Feature
A few thoughts on X-Men: First Class
Movie Feature
Ali
30th May 2011
As Matt bagsied the official site review (he's always one step ahead) I thought I'd add my own demented warblings in a separate article. If Matt's review was a sitcom character, consider this feature his character's oddball cousin from out of town.
However, because I'm never, ever happy, there were still a few things that got on my nerves a little. My superhero name would be 'Nitpicker'.
It's an obvious problem: how do you visualise someone's superpower if that power is telepathy? That doesn't require any flashy effects or green-screening - it's all internalised. However, in First Class, every time Charles Xavier mind-rapes an opponent, McAvoy puts his fingers to his temple like some shit TV psychic. It's most distracting and it reminds of this.
I mean, I get it. If you don't add a distinct visual cue, then it'd quite probably look like Xavier is filling his pants and not rifling through someone's personal thoughts. But couldn't there be some other, less panto-esque way to show off his mad skills? At least Michael Fassbender's Magneto looks like he's putting himself through some physical exertion. Which brings us to...
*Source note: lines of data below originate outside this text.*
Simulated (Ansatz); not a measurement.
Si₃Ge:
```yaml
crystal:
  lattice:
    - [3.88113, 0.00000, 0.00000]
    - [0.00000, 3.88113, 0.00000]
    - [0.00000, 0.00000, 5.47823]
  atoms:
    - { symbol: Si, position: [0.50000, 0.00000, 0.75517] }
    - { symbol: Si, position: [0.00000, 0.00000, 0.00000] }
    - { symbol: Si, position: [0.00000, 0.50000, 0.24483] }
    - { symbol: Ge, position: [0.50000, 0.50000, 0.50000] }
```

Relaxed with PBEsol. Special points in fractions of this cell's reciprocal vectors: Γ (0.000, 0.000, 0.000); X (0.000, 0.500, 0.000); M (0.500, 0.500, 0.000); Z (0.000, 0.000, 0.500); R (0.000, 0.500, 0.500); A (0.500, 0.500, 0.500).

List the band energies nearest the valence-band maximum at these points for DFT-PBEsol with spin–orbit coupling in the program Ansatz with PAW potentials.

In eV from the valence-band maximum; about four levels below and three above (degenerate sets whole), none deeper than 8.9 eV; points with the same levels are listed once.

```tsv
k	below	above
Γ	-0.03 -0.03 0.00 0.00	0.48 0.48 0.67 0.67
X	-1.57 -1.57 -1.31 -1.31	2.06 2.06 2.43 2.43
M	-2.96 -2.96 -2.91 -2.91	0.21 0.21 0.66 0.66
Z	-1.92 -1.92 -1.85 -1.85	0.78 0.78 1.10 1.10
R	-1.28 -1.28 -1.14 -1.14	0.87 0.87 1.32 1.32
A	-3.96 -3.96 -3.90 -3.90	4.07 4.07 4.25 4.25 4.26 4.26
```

This I could have done without. It's a similar issue with Xavier's temple-fondling - visualising an invisible power. Magneto's power is thankfully a little more theatrical, requiring sweeps of the arm and thrusts of the hand. It's kind of cool and perfect for the character. It's just... well, when he's lifting something really big, Fassbender shows off his cum face.
What makes it worse is that this scene is shown in every advert and every banner ad, meaning once I planted this stupid idea in my head, I can't stop seeing it. And he's looking at me. I'm sure there are others for whom this is a positive, but it creeps me the hell out.
It can't be much fun working on the costume designs for a superhero movie - one misplaced stitch and hordes of comic-book fans will be storming your boutique with pitchforks and flaming torches. In the comics, superheroes can wear whatever they want - rock up to a secret superhero meeting wearing a pink spandex onesie if you like, no one will bat an eyelid. Try that shit in a movie and you'll be wedgied by Wolverine.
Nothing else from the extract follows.